Bill Clinton photo

Press Briefing by Ambassador Kantor, U.S. Trade Representative, Carol Browner, Administrator of the EPA Webb Hubbell, Associate Attorney General Tim Wirth, Under Secretary of State for Global Affairs, and William Daley, Special Counsellor to the President for NAFTA William Frenzel, Special Adviser to the President on NAFTA

September 24, 1993

The Briefing Room

3:05 P.M. EDT

MR. DALEY: Good afternoon, ladies and gentlemen. My name is Bill Daley. Bill Frenzel and I are the coordinators of the NAFTA effort for the administration. And we are very pleased to be here. We are, of course, pleased by the decision of the Court of Appeals. NAFTA, we know, creates jobs and improves the environment. And any cloud as to the schedule of NAFTA has been lifted and we are

very pleased with that.

We have today Ambassador Kantor, Carol Browner, Webster Hubbell, and Tim Wirth who will speak, and then after they're finished they will each answer questions.

Ambassador Kantor.

AMBASSADOR KANTOR: Thank you, Bill. I first want to say that everyone up here had a hand in this important decision today. But I especially want to point out that Administrator Browner and her agency have not only been involved in this case but also involved in reviewing environmental aspects of NAFTA, helping USTR but also were so involved and so important to the negotiation we just finished which is -- of course we're very proud of -- which is the first and most important environmental side agreement ever connected to a trade agreement.

As you know, NAFTA is about changing unfair rules that Mexico has had for years which has hurt American workers. It's about jobs and -- creating them in this country, which it does. It's about making America more competitive. But it's also about cleaning up the environment.

And this morning the U.S. Court of Appeals for the District of Columbia Circuit announced its unanimous decision that the National Environmental Policy Act, known as NEPA, does not require the administration to prepare an environmental impact statement in connection with NAFTA, or the North American Free Trade Agreement. This decision reverses the June 30 decision by Judge Richey. The administration is gratified by this decision.

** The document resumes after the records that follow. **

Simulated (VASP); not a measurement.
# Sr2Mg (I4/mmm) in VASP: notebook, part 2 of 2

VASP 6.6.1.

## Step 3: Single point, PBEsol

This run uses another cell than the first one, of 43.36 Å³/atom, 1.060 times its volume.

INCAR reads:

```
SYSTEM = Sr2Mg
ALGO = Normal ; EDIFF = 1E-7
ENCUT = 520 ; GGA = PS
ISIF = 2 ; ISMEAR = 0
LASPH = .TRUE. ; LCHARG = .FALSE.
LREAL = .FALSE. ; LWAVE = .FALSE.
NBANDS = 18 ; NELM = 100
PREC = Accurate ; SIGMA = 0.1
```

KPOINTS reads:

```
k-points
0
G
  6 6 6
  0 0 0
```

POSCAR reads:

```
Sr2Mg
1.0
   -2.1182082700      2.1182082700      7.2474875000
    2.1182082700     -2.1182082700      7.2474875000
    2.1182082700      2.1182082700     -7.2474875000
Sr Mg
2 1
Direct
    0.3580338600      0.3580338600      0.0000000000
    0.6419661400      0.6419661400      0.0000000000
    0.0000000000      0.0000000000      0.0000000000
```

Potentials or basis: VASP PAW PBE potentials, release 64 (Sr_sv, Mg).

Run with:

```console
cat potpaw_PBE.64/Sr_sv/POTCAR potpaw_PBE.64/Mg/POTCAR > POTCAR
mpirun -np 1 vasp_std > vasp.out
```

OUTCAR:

It was established law that NEPA and the EIS, or environmental impact statement, requirement applied to actions of federal agencies and not to actions of the President himself. We believed and argued strongly that the negotiation of the NAFTA and the submission of implementing legislation to Congress were the essence of presidential action and therefore the EIS requirement and NEPA did not apply.

By today's decision, the Court of Appeals erases those uncertainties. We want to recognize the Department of Justice and my General Counsel, Ira Shapiro, Justice Department led by Associate Attorney General Webb Hubbell who did such a wonderful job on this.

We recognize that the Richey decision raised in the minds of many the feeling that NAFTA could have an adverse effect on the environment. Nothing could be further from the truth. NAFTA will be good for the environment.

The issue in this case never was whether this administration was committed to assuring the protection of the environment in the NAFTA. The issue was how, and we have answered that. The administration believes that NAFTA will enhance environmental protection at the U.S.-Mexico border and throughout North America. Our view is shared by six environmental organizations representing 7.5 million people or about 80 percent of Americans who belong to environmental organizations.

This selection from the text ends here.